I don't know why I feel the way I do. Right now, I'm deciding on a post secondary institution. It's my dream to go to a really good college, but every step in getting there is overwhelming me. I feel like I need to give just a bit more to make it, but I have nothing left to give. But at the same time, if I don't get there I'll have let myself, my friends, and my family down.

Beside that, I don't want to be gay. All it does is add to an already difficult life. I guess I feel like self harm would be hitting two birds with one stone; I wouldn't have to worry about my sexuality or the disappointment of failure. I don't think about it a ton, but the thought is always in the back of my mind now and I'm worried that anything else in my life could be the straw that breaks the back.

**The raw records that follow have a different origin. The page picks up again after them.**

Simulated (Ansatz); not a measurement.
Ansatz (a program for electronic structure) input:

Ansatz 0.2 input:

Re: Being gay is ruining my life

Hi @downthelane, thank you for sharing with us how things have been for you. It sounds like there's a lot that's been going on, like coming out to your friend (which is really awesome and a big step!), then how things have been with your friend after coming out, and feeling overwhelmed about life after high school. 

 

So I was wondering about (you don't have to answer these if you don't want to):

  • the kind of support that you'd like to receive from your friend? 
  • your thoughts on his suggestion of seeing a professional for some extra support - or maybe contacting Q life/Kids Helpline?
  • what you meant when you said that 'every step in getting there [to a really good college] is overwhelming me. Is this related to the studying to get into college?

Take care Heart

 

 

Re: Being gay is ruining my life

Hi @downthelane, somehow I've been in a nearly similar situation with you back when I was in college, mine was slightly complicated though. I was a closeted gay guy back then and fell in love so hard for this one guy friend of mine, I got very obsessed with him and I literally was in the brink of madness if not with the help of my best friend. He was the second person I opened up with my sexuality, right after calling the guy late at night to confess my love hahah. I was very devastated that night that I needed someone to know the entire situation i was in and console me from the pain. My best friend was very shocked, the reply I got from him was "I wish you hadn't told me." I was hurt, really, i told him "just deal with it you b*tch!" Hehe we are very vulgar only to each other, he knows that behind that faint smile I show to people is a ferocious beast that will devour anyone who tries to corner me. And I know he's got a nasty personality too when triggered, hehe. It was awkward for a day until he broke the silence and told me frankly that he doesn't care what I think I am because I will always be a guy for him and will keep treating me as a guy. And up until now, he's still my buddy and everything was still the same. He is straight and he is in a relationship with his long time gf. I admit, this guy is handsome, he's actually my type. I tend to stare at him when he sits still and just keep silent. But when he starts to talk, I completely lose all that romantic attraction towards him haha. 

 

I know this is over a year now but I still hope you'll be able to read this. I wish you could share more of your experiences as a gay guy as I have more to share too. I'm in my mid 20' and I'm still experiencing a lot of confusions in life. I'm only open with my very close friends but plan to really get out in the open and find peace and happiness.

Re: Being gay is ruining my life

Hey @wandering, welcome to RO! Smiley Happy

 

Sexuality can definitely be confusing to figure out. It sounds like this is an ongoing issue for you and you're hoping to find some clarity? I think once we get into our 20s there's a lot of pressure to have our shit together, which can just make it that much harder to work through things. It's awesome that you're able to be open with your close friends - do you think talking to them about this would be useful? There's also a couple of stories in our sexuality section that might be helpful. You're definitely not alone Heart

 

I also noticed you're an overseas user. While a lot of mental health struggles are universal, I just wanted to point out that we're an Australian-based site and so the support we can offer may be a bit more limited Smiley Happy

______________________________________________________
No human being, however great or powerful, was ever so free as a fish

Re: Being gay is ruining my life

Thanks @lokifish for welcoming me Smiley Happy I didn't notice that this was an australian site haha, thanks for pointing that out too. Being able to read and share experiences with people like us helps me a lot. I rarely see discussions that I can relate to as most of us find it hard to share these things in public even with an anonymous entity. I'll be sure to check sexuality section to see more threads that may give me more insight in life. Lots of thanks!